(a) The capital of the Bank, together with all funds and credits that it may obtain from any loans, credits, grants, or other advances from the United States Government, or any related instrumentality empowered to make funds available to the Bank or any international finance institution or from private financial institutions that may provide loans or credits to the Bank, shall be available for investment by the Bank whether in the form of loans or stock in enterprises controlled by private individuals, partnerships, or corporations engaged in business or industry of whatever nature, that are deemed to conform to the objectives of furthering the economy of American Samoa except as may be limited by subsection (b). The loans or stock investments and all temporary short term investments must be made on the terms and conditions that the management of the Bank may determine and shall be approved by the Board of Directors and must be based on prudent and sound business judgment, as to the capacity of the prospective borrowers to repay, and all stock investments made where, in the judgment of the board, the prospects of successful operation of the business or industry seem warranted. The loans or credits authorized by this section may be only to qualified borrowers who are American Samoans or permanent residents of American Samoa.
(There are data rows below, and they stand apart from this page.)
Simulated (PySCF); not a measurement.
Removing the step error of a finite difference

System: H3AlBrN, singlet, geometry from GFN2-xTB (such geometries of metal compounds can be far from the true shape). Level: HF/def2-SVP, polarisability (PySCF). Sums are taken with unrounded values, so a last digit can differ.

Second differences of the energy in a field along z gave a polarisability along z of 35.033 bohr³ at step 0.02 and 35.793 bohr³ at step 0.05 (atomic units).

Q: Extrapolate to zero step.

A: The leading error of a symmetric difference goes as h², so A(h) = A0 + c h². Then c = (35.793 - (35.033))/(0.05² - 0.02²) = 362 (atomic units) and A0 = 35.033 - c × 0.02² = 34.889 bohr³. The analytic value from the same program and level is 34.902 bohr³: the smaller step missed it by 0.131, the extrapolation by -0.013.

(b) The Bank may guarantee loans or equipment leases by qualified lenders or equipment leasing firms, and it may guarantee construction performance bonds by bonding companies to entities fully or majority owned or controlled by American Samoans who although having rea-sonable assurance of repayment, do not qualify for loans, leases, or performance bonds under the requirements imposed by the original lender, lessor or bonding agency. The guarantees by the Bank may not exceed in the aggregate at any one time a total of fifty percent (50%) of the capital and surplus (excluding undivided profits) of the Bank; nor may the aggregate of Bank loans to and guarantees for any person or entity, or group of persons or entities with a common ownership, business, or financial interest, exceed 10% of the Bank’s capital and surplus unless the loan or the performance of a contract is secured directly or under right of assumption of col-lateral property, tangible or intangible, carrying a written and expert appraisal of at least 35 percent in excess of the amount guaranteed. All guarantees shall be approved by the Bank’s Board of Directors. In making guarantees and thus assuming contingent liability, the Bank shall, consistent with conservative Banking principles, keep at all times a portion of its capital funds invested in securities of the Treasury or other agencies of the United States.
(c) Commercial, or non-residential, guarantees under this section shall not exceed 90 percent of the loan amount or the total encumbrance granted to secure such loan and guarantee, whichever is less.
(d) Guarantees of home loans under this section may, in the discretion of the Bank Board of Directors, exceed 90% of the loan amount, provided that such loan and guarantee is fully secured and collateralized by the home to be constructed or improved.History: 1972, PL 12-67 § 2, 3; amd 1973, PL 13-28 § 1, 2; 1978, PL 15-78; 1980, PL 16-81 § 1; amd 1987, PL 20-21 § 1; amd 2007, PL 30-4.
Amendments: 1973 Subsection (a): amended generally.
Subsection (b): deleted provisions relating to investment of capital funds by Bank.
1978 Subsection (b): amended generally.
1980 Subsection (b): added “of the total encumbrance granted” to next to last sentence.
1987 Replaced “Loans” with “Loan guarantees” in section title. Subsection (b): replaced language concerning loan guarantees with clarifying language and required approval of all guarantees. Subsections (c) and (d): added.
Common stock issued by government corporation to a Bank in exchange for retirement of debt was not improper and was within authority of corporation’s board of directors. Fa’atiliga v. Lutali, 3 A.S.R.2d 139 (1986).